You could run a VM to start with. VirtualBox is nice. What distro are you thinking of running? Scientific Linux and Fedora have good KVM support.
You don't really need to worry about the CPU as much as the NIC, Video Card, and age of the hardware.
In general, hardware six months to a two years old works the best with Linux. The brand new stuff may or may not have drivers yet, or they may or may not be in the kernel. Don't be shy about buy last years model; it'll probably work better then the newest one.
Intel NICs have good support, but Broadcom and Realtek can be problematic. For a newbie, it's much easier to pull stuff from a repo on the Internet rather then a flashdrive.

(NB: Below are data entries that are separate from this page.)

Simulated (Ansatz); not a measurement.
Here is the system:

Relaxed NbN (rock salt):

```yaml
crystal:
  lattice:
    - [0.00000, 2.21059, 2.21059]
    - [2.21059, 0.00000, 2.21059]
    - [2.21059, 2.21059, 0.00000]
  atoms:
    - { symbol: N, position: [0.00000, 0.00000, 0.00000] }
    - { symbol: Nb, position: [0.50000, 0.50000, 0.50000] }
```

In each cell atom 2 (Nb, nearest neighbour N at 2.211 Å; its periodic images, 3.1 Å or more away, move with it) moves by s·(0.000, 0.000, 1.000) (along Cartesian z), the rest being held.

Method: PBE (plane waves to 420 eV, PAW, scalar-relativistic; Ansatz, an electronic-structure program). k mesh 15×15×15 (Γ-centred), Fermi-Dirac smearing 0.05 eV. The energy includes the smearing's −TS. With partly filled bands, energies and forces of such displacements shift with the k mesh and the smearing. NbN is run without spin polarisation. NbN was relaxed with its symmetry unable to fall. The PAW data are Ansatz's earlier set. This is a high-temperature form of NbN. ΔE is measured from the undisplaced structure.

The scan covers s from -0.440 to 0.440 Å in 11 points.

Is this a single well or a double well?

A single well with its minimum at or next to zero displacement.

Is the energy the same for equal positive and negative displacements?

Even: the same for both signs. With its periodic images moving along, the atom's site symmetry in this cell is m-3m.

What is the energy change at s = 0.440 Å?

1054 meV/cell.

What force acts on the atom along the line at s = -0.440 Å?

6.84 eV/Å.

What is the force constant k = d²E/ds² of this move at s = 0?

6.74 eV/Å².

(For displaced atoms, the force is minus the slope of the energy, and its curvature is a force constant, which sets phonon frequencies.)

Video cards can influence quite a few things. You'll need to decide if you want to run the proprietary drivers or the FOSS drivers. The proprietary drivers will give you 3D support, but they work best when packaged by the distro. AMD and Nvidia are the two options for use with proprietary drivers, and Debian, and it's derivatives, package the drivers in the repos. The FOSS drivers are good and getting better. They don't have 3D support, but if you don't care about that, they're more then adequate. As a plus, you'll get fun stuff like kernel mode setting and a graphical boot screen with the FOSS drivers. Intel has had problems with the graphics driver for the GPU integrated into their CPUs, but that's getting worked out.
UEFI has been known to give Linux some problems, so I would think about that as well. Actually most consumer motherboards
All distros should have kernels with TRIM support.
Linux has enough knobs to tweak, if you really want to get into it, for any performance nut.

You could tweak the sysctl settings, tweak the filesystems, or tweak the applications. Then there is Gentoo which lets you recompile everything.
My personal pick in hardware would be a Tyan S8010 with a Opteron 4234 or an Intel BOXDH67CLB3 with an i3-2130 and a Radeon HD 6770.